A view of Notre Dame's Golden Dome from outside the Notre Dame police department headquarters on Monday, April 20, 2015, in South Bend. SBT Photo/ROBERT FRANKLIN
A view of Notre Dame's Golden Dome from outside the Notre Dame police department headquarters on Monday, April 20, 2015, in South Bend. SBT Photo/ROBERT FRANKLIN
The sponsors of House Bill 1022 insist they want private universities in Indiana to be more open with police records. The bill, they say, will create a new and stronger level of transparency. And the universities themselves, who helped craft the bill, have said they want to be more open when it comes to public safety.

The bill comes in the wake of controversies about sexual assault investigations on university campuses, as well as a lawsuit by media giant ESPN on whether police records by the University of Notre Dame should be public.

So would the bill really meet the bar its proponents tout? How much more open will the records of police forces at Indiana’s private universities really be?

In the case of one key player, Notre Dame, the answer apparently is not much more at all.

The Notre Dame Security Police department handles hundreds of calls, complaints and cases each year. But of all those, House Bill 1022 would apply to a relatively small number.

That’s because the bill does not hold private universities to the same standard as municipal police departments. It limits what information would need to be publicly released only to incidents that result in arrests or incarcerations for criminal offenses.
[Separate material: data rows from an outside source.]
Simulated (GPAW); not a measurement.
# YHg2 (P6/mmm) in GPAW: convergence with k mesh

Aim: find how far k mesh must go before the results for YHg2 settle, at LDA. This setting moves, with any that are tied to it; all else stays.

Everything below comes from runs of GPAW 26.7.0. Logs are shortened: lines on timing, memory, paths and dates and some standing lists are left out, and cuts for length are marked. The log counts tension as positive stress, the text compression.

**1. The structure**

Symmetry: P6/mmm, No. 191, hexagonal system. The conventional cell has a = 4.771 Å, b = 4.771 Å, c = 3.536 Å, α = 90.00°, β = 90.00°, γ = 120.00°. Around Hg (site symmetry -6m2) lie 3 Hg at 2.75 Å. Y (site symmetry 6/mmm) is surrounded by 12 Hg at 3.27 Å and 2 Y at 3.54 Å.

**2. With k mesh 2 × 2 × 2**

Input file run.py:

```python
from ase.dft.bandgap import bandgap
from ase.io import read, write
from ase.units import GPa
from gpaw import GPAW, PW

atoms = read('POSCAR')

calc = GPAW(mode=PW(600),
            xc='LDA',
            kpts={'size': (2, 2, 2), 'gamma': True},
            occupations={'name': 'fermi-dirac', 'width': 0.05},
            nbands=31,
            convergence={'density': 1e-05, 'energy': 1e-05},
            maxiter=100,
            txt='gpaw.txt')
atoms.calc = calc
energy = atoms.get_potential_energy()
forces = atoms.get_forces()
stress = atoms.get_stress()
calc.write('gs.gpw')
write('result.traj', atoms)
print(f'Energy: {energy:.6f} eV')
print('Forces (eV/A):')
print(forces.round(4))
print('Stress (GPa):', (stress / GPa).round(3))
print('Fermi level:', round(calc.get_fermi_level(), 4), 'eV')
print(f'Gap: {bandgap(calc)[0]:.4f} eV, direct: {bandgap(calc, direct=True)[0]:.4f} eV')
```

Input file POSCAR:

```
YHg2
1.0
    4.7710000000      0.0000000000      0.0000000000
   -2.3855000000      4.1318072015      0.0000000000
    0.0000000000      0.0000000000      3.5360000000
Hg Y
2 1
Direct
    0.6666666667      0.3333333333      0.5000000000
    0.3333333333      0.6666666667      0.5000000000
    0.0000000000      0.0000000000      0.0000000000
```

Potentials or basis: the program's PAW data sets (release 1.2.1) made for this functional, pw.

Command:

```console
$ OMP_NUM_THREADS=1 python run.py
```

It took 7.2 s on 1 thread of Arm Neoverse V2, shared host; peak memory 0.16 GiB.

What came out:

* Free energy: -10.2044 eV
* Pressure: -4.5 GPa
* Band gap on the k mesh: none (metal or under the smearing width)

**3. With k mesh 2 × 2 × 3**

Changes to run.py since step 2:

At Notre Dame over the past two years, the total number of arrests was 126 — or about 60 per year, according to university spokesman Dennis Brown. That represents just a fraction of incidents handled by Notre Dame police. In 2015 alone, nearly 1,300 cases were listed on the university police crime log.

What kinds of incidents would be exempt from the proposed law? In recent years at the university, for example, a student died when the scissor lift on which he was filming a football practice fell to the ground; a man on a crew cutting down trees on campus was killed by a falling tree; and a man was critically injured when he fell down a stairwell in the university’s Main Building.